Monday 7 January 2013

Statistics Updates

In the relatively recent past I have been redeveloping index rebuild functionality that I setup for use by an employer.

We now have a weekly routine that rebuilds anything > 40% fragmentation and a daily routine for anything about 90% fragmentation. I would like to lower those numbers but our SAN crashes when too much disk activity hits it and the SAN boys are at a loss to resolve so I need to manage the volume of activity a little, it's not a great compromise but it helps.
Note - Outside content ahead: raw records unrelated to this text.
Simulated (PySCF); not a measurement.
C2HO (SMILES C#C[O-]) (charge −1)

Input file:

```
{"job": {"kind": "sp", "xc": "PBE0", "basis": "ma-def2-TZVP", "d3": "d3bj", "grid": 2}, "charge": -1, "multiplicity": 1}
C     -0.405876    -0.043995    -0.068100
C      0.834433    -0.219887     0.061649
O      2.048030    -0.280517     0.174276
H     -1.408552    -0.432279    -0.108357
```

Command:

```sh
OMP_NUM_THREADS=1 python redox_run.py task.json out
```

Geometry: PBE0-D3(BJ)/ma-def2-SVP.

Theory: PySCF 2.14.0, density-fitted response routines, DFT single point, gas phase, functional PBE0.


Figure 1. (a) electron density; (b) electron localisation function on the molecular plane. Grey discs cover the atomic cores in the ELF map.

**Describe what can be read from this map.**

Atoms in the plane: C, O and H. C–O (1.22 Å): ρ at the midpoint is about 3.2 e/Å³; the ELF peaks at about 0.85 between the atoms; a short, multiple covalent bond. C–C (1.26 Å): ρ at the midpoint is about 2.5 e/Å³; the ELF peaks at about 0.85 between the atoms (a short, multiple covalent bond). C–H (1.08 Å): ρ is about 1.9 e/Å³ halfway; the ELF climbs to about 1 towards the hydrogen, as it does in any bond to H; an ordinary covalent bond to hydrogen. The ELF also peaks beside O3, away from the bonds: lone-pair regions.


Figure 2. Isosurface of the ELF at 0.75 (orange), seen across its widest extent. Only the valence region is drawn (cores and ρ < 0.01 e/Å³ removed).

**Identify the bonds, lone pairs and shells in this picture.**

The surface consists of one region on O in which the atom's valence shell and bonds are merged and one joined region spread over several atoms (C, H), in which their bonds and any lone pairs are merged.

What we also do at the end of the index rebuild process is EXEC SP_UPDATESTATS to force an update of any statistics that need it. SP_UPDATESTATS only operates on stats that need updating but it still has to check them all but usefully outputs a list of everything and the operation undertaken. The alternative statement UPDATE STATISTICS does an update regardless so would significantly increase overall load. I'e just found yet more useful information on statistics updates which much more succinctly talks about parameter sniffing that I have seen on other sides on Kimberley's site .

The most recent change I have had included is for each table the first action is to rebuild any non-unique clusters which are common in one system I use (and invariably easy to fix as I've tried to explain) - this is because (certainly in SQL Server 2005 and above) if a non-unique cluster is rebuilt all other indexes on that table are rebuilt too - so we check for the need to rebuild those non-unique clusters first & if that happens ignore all other indexes on the given table to avoid the risk of duplicate activity.


Work outstanding :

  1. I have spotted how to identify the sample size set by the designer on statistics so I wouldto alter the code to reuse that sample size so that design decisions remain in place as we have become increasingly conscious of the value of appropriate sample sizes whilst wanting to avoid 100%. 
  2. Identify a means of deciding, per database / table, if automatic stats updates are allowable so reducing the risk of updates during operational hours - this might mean some tracing to identify if any of the problems we are encountering are caused by this activity.
  3. Review use of online index rebuilds and tempdb rebuilds - in testing these have worked really well.
  4. Review use of reorganisation, at one point we were not reorganising becasue sometimes it took longer than a rebuild but because of its page by page nature it can be stopped and will work better with other activity so it is possible we want to up the percentage that is acceptable for a rebuild - I think that needs deciding server by server but needs better consideration.